Yelp reworked its data streaming architecture by employing Apache Beam and Apache Flink. The company replaced a fragmented set of data pipelines for streaming transactional data into its analytical systems, like Amazon Redshift and in-house data lake, using Apache data streaming projects to create a unified and flexible solution.
Yelp manages the properties of business entities, one of the primary data entities in its platform, in two different online systems. The legacy part of the platform stores business properties in the MySQL database, whereas a newer part that adopted microservices architecture uses Cassandra for storage.
Historically, the solution to stream data from online databases to offline (analytical) ones consisted of separate data pipelines for both areas that manage business properties. The solution used MySQL Replication Handler to push data from the legacy system and Cassandra Source Connector to push data from the new system. In both cases, updates were published into Apache Kafka and Redshift Connector synchronized the data to the corresponding Redshift tables.
Previous Streaming Architecture for Business Properties (Source: Yelp Engineering Blog)
The original solution with separate data pipelines, streaming data across from online databases to analytical data stores demonstrated weak encapsulation as data tables in offline (analytical) data stores mirrored exactly corresponding tables in online databases, exposing data analytics teams to data discrepancies and data accuracy issues. Additionally, analytical processes had to collect data from multiple tables and normalize these to a consistent format. Lastly, since table schemas were identical between online and offline data stores, changes to schemas had to be applied in both places, introducing maintenance challenges.
The team at Yelp decided to address these problems with the original solution by abstracting away internal implementation details of online systems and providing a consistent experience for clients using analytical data stores. Hakampreet Singh Pandher, senior data engineer at Yelp, explains the approach that the team settled on:
[...] we implemented a unified stream that delivers all relevant business property data in a consistent and user-friendly format. This approach ensures that Business Property consumers are spared from navigating the nuances between Business Attributes and Features or understanding the intricacies of data storage in their respective online source databases.
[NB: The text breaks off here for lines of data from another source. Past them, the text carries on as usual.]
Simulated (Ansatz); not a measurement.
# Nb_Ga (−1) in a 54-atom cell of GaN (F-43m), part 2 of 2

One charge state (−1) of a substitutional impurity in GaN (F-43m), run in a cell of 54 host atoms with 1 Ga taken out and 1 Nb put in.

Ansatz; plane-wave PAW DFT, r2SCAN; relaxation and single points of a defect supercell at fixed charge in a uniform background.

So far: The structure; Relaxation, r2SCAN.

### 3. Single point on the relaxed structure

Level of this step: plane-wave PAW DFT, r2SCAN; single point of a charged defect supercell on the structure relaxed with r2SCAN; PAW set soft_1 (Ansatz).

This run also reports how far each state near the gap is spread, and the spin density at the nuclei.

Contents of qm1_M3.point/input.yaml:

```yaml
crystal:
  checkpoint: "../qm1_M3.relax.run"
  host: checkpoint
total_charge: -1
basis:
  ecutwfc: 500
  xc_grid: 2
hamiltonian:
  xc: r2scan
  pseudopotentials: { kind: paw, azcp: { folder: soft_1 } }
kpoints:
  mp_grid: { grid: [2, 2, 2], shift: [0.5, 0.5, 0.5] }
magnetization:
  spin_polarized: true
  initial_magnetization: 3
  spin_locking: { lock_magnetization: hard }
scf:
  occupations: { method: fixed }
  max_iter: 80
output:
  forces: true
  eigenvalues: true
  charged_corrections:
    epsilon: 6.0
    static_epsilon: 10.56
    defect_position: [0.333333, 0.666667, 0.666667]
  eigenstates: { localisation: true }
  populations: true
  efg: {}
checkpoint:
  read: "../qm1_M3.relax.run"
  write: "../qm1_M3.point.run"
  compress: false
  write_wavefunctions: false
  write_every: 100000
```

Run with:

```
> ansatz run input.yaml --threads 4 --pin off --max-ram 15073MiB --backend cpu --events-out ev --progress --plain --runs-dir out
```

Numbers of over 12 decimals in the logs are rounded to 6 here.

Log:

The team leveraged Apache Beam with Apache Flink as a distributed processing backend. Apache Beam transformation jobs sourced data from legacy MySQL and newer Cassandra tables, transformed the data into a consistent format and published it into a single unified stream. Engineers employed a Joinery Flink job to merged business properties data with corresponding metadata. Another job was used to address issues with data inconsistencies and finally with, the help of Redshift Connector and Data Lake Connector, business properties data landed in the two main offline data stores.
New Streaming Architecture for Business Properties (Source: Yelp Engineering Blog)
The overall impact of overhauling the streaming architecture was enabling data analytics teams to access business properties data through a single schema, which helped with data discovery and ease of consumption. The team also leveraged the entity-attribute-value (EAV) model to help incorporate new business properties into the system with reduced maintenance overhead.